Perfection

I wanted a job. I wanted an apartment. I wanted to feel free. As I lay here, the minutes ticking by, and the sun shining in my bedroom window, I know it’s time to get up. I am not free.

Things always look better until you get what you want. I have a job that makes me feel like I’m suffocating. I want to write. To paint. I want to walk out of my apartment and instead of going to work, go for a long walk and do photography and clear my head.

As of right now, I work a job that has me work 7 days in a row every other week. It’s a heavy people person job, which I can be but it’s not a defining quality. Every time I have to get up, I can feel myself withering away. My grandma just passed and I keep screwing up at work. Just from sheer exhaustion and I guess I just don’t want to be there.

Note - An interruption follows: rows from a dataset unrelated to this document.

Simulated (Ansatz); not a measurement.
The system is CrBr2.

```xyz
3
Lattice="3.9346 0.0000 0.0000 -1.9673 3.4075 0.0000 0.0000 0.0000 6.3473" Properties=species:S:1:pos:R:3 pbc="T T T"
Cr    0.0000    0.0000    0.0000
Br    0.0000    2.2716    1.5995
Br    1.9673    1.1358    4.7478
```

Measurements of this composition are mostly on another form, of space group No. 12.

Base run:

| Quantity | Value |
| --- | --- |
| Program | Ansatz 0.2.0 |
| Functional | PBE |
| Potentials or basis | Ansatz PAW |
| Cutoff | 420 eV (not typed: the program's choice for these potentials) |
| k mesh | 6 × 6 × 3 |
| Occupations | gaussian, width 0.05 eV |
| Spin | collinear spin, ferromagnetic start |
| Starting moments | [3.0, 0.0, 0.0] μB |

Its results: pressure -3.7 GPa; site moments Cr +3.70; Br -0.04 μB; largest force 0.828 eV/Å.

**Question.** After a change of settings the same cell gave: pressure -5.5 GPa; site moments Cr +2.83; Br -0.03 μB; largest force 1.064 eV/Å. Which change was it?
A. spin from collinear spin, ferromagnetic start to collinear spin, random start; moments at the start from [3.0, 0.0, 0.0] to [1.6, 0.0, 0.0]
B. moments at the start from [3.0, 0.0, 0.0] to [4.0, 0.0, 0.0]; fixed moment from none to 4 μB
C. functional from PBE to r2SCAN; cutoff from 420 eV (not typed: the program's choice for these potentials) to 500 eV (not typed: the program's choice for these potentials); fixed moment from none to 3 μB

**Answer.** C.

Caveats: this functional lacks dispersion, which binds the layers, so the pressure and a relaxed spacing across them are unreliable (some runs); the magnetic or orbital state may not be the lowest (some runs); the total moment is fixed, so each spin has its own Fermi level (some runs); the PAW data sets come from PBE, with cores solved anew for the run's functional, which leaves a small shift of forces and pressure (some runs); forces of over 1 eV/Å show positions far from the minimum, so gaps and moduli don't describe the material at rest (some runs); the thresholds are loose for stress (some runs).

I have a trip planned for Colorado, next week. I think when I get back I’ll start to dig myself out of this hole. I have felt so pointless and hopeless for so long. I just need to be happy. I need to think for a bit. When I come back I am going to take a weekend to just pull my life out of the darkness and misery it’s been for the last year.

I don’t know how to get out of bed today. I know I will because there is no choice. But, I’m just so unhappy. I’ve been trying for so long to be perfect. Tan, slim, happy, rested. Perfection is constantly on my mind. I let no one down. I feel guilty for everything I do. But, at some point it’s enough. I’m unhappy. What about me?